Private Parts

Metro Pulse

DIRECTED BY: Betty Thomas

REVIEWED: 08-11-97

Radio is the most intimate mass medium, and the most mysterious. It goes everywhere--the car, the office, the home--like a personal jukebox, gossip fence, confessor, and shrink all in one. The Internet can match radio's anonymity and immediacy, but not its personality or vitality.

Few voices on the radio today are as personal--if not necessarily vital--as Howard Stern's. The original "shock jock," Stern brought an entirely new level of intimacy (or something) to the medium, talking incessantly about everything from his own "miniscule schlonger" to his guests' sexual habits. The problem is, the idea of Howard Stern--the consummate bad boy exposing all of society's hypocrisies--has always been more fun than the repetitive, juvenile reality.

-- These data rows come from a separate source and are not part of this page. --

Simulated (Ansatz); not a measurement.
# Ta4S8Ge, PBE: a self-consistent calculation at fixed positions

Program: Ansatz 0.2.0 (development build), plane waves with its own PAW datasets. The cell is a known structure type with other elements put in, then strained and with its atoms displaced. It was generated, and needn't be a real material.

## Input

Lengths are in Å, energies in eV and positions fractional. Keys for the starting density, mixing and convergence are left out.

Fortunately, the breezy, funny biopic Private Parts (1997, PG-13), which stars Stern as himself, is mostly a celebration of the idea. We get to watch as the clutzy, homely kid with the nondescript voice scrabbles his way to stardom solely on the basis of his belief in saying whatever happens to cross his sex-besotted mind. The movie isn't afraid to make Stern look like a jerk, but he--along with his trusty sidekick Robin Quivers--inevitably comes off better than the prudish corporate honchos who love Stern's ratings but hate his show. It also details the ups and downs of Stern's marriage to his wife Alison, whom he clearly adores. Stern fans complained the movie defanged their idol, making him too cuddly and well-intentioned. But for non-fans, a somewhat cleaned-up and more likeable Howard Stern is by no means a bad thing.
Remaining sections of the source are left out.